Jobmined, Part II (ish) [2]

This is a continuation of my previous post.

Let's take a look at the posting breakdowns by faculty. There were 94 unique disciplines represented during the first weekend of JobMine postings.

This all goes to show that there are a lot of co-op programs here at the University of Waterloo. I believe the official number, according to the registrar's office, is over 120 different undergraduate programs.


3 way Eulerian plot for MATH, ENG, OTHER

Thankfully the data was graphable on an planar area-proportionate Eulerian graph using ellipses (using eulerAPE and then doing some post-processing in Photoshop to make it look better, since I couldn't find a Python or R library that could do what I wanted). From STAT 230, this is because if you assume their areas (or probabilities) sum to 1, this results in 6 free parameters. However, this may not always result in a planar graph.

For the sake of simplifying the computation, I've combined a few of the job posting disciplines together under the "other" category, which includes faculties like Applied Health Science (AHS), Science (SCI), Environment (ENV), as well as all the disciplines targeting an umbrella category—like All Business (unspecified), All Chart Prof Acct (CPA), All Finance (unspecified), All Health Informatics, All Info Tech (unspecified), to name a few.

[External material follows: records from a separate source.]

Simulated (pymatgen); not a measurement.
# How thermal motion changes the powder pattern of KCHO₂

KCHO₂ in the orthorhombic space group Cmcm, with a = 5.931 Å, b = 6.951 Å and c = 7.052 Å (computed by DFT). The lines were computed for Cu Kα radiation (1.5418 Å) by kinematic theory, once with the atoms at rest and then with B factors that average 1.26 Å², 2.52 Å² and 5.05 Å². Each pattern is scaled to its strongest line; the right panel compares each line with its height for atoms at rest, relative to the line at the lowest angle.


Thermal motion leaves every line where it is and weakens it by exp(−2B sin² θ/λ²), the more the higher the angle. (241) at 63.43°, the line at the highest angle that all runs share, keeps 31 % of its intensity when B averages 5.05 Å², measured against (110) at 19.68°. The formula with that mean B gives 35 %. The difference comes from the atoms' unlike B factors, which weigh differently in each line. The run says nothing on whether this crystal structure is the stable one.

To no big surprise, the demand for technology jobs is significantly higher than all the other faculties.

If you’re an Engineering or Math student, there's good news—there are jobs for you, even in this crappy economy! Roughly 85.91% of jobs on JobMine during the first round this term were targeted towards Math or Engineering students.

This is somewhat disheartening for students in the other faculties (Arts, Applied Health Sciences, and Science) who make up the remaining 14.09%, but then again, students aren't limited to applying for jobs with disciplines targeting their faculties. Personally, I've always applied to "ENG-Software" and "ENG-Computer" jobs, which may not cross-list "MATH-Computer Science" as one of the targeted disciplines.

In fact, 60.44% of postings were exclusively targeted at MATH and Engineering students (the bottom three sections in the diagram above). That's somewhat surprising, considering that according to the official headcounts, out of the 34126 undergraduate students enrolled in Fall 2015, 8409 were Engineering students, and 7074 MATH students—making up 45.37% of the undergraduate population.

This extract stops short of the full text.